When Two or More Are Gathered . . . A Starling Story

When Two or More Are Gathered . . . A Starling Story April 2, 2018

 

 

While recently visiting in Boston, I stayed on the third floor of an old Victorian bed and breakfast.  What I found curious about the old house were all the staircases and winding hallways, a true maze.   An elaborate, broad staircase led from the first floor sitting and dining rooms to the second floor.  There was also a servants’ stair near the kitchen.  To get to the third floor, one took the broad stair off the dining room and then switched to the servants’ stair and then to a tiny, very narrow stair at the rear of the house, which was hidden behind a closed door, and so narrow that one could only go up sideways.

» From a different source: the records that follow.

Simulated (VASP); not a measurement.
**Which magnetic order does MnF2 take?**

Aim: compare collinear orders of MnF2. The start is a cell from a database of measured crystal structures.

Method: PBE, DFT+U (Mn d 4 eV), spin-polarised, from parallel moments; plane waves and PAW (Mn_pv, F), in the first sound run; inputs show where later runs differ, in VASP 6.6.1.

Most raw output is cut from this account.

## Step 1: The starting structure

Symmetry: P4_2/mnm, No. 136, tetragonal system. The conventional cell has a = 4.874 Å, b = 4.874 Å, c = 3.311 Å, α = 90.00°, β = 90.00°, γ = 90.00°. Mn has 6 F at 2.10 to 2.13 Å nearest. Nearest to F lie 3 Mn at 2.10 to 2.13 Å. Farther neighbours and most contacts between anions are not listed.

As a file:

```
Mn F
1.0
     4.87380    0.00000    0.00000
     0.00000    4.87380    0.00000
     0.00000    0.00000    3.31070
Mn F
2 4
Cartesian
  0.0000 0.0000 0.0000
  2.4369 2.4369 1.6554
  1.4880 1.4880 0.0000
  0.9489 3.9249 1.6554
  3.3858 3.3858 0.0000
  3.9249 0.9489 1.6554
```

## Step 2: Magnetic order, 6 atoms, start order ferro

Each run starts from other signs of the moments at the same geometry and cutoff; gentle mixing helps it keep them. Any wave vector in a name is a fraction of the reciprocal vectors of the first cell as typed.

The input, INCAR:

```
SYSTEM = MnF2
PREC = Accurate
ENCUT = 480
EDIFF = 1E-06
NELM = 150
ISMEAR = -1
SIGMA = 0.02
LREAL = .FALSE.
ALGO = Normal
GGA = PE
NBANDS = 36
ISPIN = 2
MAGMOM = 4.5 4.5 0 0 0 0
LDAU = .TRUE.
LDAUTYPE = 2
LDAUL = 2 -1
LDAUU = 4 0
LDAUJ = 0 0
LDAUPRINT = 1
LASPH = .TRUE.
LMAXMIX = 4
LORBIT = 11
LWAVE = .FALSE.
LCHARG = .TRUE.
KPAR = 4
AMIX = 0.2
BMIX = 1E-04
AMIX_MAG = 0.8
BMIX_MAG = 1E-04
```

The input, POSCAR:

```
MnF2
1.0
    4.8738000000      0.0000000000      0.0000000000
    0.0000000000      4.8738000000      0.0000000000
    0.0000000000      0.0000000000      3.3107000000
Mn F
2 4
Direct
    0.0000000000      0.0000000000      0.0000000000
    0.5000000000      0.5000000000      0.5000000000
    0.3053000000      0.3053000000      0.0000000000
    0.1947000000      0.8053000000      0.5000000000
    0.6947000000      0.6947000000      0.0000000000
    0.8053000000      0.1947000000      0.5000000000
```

It was halfway up this narrow stairway, that on the fourth morning I found the small black and white starling.  I had found it curious earlier that the landing was littered with pieces of string and bits of wood.  When I saw the round, black and white bird, I knew they were his. After several failed attempts to coax him up the stairs, I went for help.

On the first floor was a very busy, harried-looking woman, rushing into the dining room which was completely full of hungry, anticipating guests.

I said to her, “There’s a bird upstairs.”

She was instantly alert, eyes wide open.  She stopped, frozen, mid-movement, arms full of steaming, hot breakfasts and asked, “Where?

I said, “In the tiny staircase and I can’t get him out.”

She put all the plates down on the nearest buffet and we rushed for the stairs.  She thrust two corn muffins into my hands. I asked, “What about all these people- the 40 or 50 of them in the dining room.  She answered, “They’ll take care of themselves.”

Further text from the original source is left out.